2025-04-21 6 min read

I Built Two Data Projects from Scratch. Here Is What the Tutorials Didn't Tell Me.

#Data Science#Learnings#Python#Personal

There is a specific feeling you get when you finish a coding tutorial. You feel powerful. You feel like you can take on any dataset in the world because, in the tutorial, the data was perfect. The CSVs loaded without errors. The columns were named logically. The correlations were obvious.

Then I tried to build something on my own, and that feeling evaporated immediately.

Over the last few weeks, I built two end-to-end projects. The first was an analysis of Brazilian E-commerce logistics (Olist), and the second was a predictive model for Mental Health in the Tech Industry.

These weren't just exercises in typing Python syntax. They were exercises in frustration, debugging, and eventually, realization. I learned more about the actual job of a data scientist in these two projects than I did in months of watching videos.

Here is the detailed breakdown of what I actually learned.

1. The "Gender" Column Nightmare (Data Cleaning is 80% of the Job)

We all hear the cliché that data cleaning is 80% of the work. I thought that meant handling a few NaN values or dropping a duplicate row.

Then I opened the Mental Health in Tech dataset.

I wanted to see if gender played a role in how likely someone was to seek treatment. I expected the Gender column to contain maybe three or four distinct values. Instead, because the survey used a free-text field, I found dozens of different variations.

I didn't just see "Male" and "Female." I saw:

  • "male-ish"
  • "something kinda male?"
  • "Cis Male"
  • "fluid"
  • "Agender"
  • "Guy (-ish) ^_^"

If I had blindly tossed this into a machine learning model, the algorithm would have treated "Male" and "male" as two completely different genders. It would have seen "Guy (-ish)" as a statistical outlier rather than a human being.

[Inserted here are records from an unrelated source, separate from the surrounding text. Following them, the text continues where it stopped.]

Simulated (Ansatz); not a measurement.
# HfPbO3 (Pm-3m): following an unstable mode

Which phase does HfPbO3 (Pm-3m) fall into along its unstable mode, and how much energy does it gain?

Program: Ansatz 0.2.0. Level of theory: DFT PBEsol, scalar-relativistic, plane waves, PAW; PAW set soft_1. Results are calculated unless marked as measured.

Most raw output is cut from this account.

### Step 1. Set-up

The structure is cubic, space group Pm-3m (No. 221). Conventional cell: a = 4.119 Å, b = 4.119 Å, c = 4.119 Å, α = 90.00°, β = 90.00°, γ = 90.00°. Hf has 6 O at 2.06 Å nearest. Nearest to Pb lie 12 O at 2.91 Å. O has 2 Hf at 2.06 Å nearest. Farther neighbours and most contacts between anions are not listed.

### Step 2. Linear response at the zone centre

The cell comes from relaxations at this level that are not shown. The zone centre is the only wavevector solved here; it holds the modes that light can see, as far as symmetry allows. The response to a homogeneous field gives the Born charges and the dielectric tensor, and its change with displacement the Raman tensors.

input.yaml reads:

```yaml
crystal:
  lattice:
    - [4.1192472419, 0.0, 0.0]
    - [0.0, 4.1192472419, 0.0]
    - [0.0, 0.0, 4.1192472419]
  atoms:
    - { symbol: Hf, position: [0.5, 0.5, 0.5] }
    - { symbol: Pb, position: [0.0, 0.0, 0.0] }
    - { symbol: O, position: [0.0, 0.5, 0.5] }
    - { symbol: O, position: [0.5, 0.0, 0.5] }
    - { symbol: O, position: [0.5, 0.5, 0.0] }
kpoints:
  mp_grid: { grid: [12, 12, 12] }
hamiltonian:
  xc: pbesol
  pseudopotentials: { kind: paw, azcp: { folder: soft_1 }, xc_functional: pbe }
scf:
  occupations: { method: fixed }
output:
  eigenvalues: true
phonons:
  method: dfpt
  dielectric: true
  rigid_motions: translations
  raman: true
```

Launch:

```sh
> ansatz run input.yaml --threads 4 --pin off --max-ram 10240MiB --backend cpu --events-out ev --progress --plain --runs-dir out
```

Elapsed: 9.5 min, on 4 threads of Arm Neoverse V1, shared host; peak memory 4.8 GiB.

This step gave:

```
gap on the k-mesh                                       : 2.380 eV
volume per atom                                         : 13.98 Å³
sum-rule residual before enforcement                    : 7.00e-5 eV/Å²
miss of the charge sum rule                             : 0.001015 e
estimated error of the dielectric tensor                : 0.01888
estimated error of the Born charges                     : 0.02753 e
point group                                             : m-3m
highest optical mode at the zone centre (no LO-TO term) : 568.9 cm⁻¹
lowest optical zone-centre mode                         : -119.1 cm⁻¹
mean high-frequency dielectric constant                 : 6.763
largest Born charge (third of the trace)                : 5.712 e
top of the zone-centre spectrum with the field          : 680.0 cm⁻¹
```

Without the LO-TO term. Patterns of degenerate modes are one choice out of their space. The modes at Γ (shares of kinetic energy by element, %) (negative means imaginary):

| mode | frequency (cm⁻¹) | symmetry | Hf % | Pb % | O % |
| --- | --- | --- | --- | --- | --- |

I had to write a custom normalization loop. I created lists of strings that mapped to standard categories—Male, Female, and Trans. I had to make judgment calls on how to group them.

The Lesson: Algorithms are stupid. They don't understand context. If you don't get your hands dirty and read the actual rows of data, your fancy Random Forest model is going to output nonsense. You cannot automate understanding the humans behind the data.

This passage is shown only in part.